Ethan: I have. Last vestiges of the NRA attempting to be relevant? No end of foolishness when the gun advocates come out of the woodwork.

Phil: Some might say the same about those sanctuary cities you support for illegal immigrants.

Ethan: The difference, of course, is that the sanctuary cities I support actually make people safer. Fewer gun laws make us less safe.

Phil: Or, you might say, one is looking to protect a constitutional right and the other is looking to protect criminals.

Ethan: Or, you might say, one is looking to protect our inalienable rights to life, liberty and the pursuit of happiness (from anti-American laws that harm immigrants), and the other thinks the movie “Red Dawn” was a true story.

Phil: It seems a bit hypocritical of you to say that one legislative action attempting to buck federal laws is OK, and the other isn’t, don’t you think? Elected officials take an oath to uphold all the laws and the Constitution, not pick and choose.

Ethan: Truth be told, I have no problem with these elected officials speaking their foolishness out loud. That’s their right. And then it’s my right to ridicule them.

Phil: Whether from the left or the right, if you want to protest federal policy, I suggest you actually protest. Or lobby a congressperson. Or run for federal office yourself. Stop wasting time by debating and adopting local legislation that is meaningless.

Ethan: I bet you would have loved the resolve I offered as a state senator to oppose the war in Iraq. Maine was actually the first state in the nation to go on record opposing that war!

Phil: Your resolution stopped that war in its tracks. Which is my point. While I may agree with the sentiment of protecting our Second Amendment rights, these elected officials have better things to do than pass useless resolutions that no court would uphold.

Ethan: Just to be clear, sanctuary city language passed by local governments is not non-binding. Portland’s law, passed before I became mayor, is a legally binding ordinance that ensures our police department does not spend local money helping ICE harass our residents. And since there is no requirement that a local municipality enforce federal immigration law, it’s both binding and legal.

Phil: You are splitting hairs. The requirement that Portland law enforcement can’t cooperate with federal law enforcement is very different than those who are passing resolutions declaring that they will harbor illegal immigrants. In that case I have an even deeper opposition.

Ethan: It’s not about harboring anyone. It’s about saying we won’t check the papers of a 5 year old who is in kindergarten, or a mother who needs shelter, or a grandparent who comes to our soup kitchen for food. Compare that to a community telling local cops not to take the gun out of the hand of someone who is a danger to public safety.

Phil: Look, I am a big believer in local control, and you’re right that elected officials can say whatever they want. But, for my money, our federal government is here to keep us safe and a local official shouldn’t be spending time picking and choosing which federal law they want to enforce.

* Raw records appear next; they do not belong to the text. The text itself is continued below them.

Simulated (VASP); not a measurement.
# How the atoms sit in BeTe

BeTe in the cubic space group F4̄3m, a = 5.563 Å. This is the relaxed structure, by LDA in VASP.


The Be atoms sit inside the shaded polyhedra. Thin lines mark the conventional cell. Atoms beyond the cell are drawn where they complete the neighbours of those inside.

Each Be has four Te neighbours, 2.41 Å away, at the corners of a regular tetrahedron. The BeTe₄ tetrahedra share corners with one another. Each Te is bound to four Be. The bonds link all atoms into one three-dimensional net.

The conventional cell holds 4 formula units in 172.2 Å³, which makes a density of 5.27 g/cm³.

Ethan: I love it when you talk about a strong federal government. So sexy!

Phil: If you think that’s sexy, you should hear me talk about the Federalist Papers.

Ethan: I always knew you were a secret Alexander Hamilton fan.

Phil: I am. Especially when he said, “Vigor of government is essential to the security of liberty.”

Ethan: I prefer what he said to Thomas Jefferson: “There are approximately 1,010,300 words in the English language, but I could never string enough words together to properly express how much I want to hit you with a chair.”

Phil: Sometimes that’s how I feel about local officials seeking to set federal regulations….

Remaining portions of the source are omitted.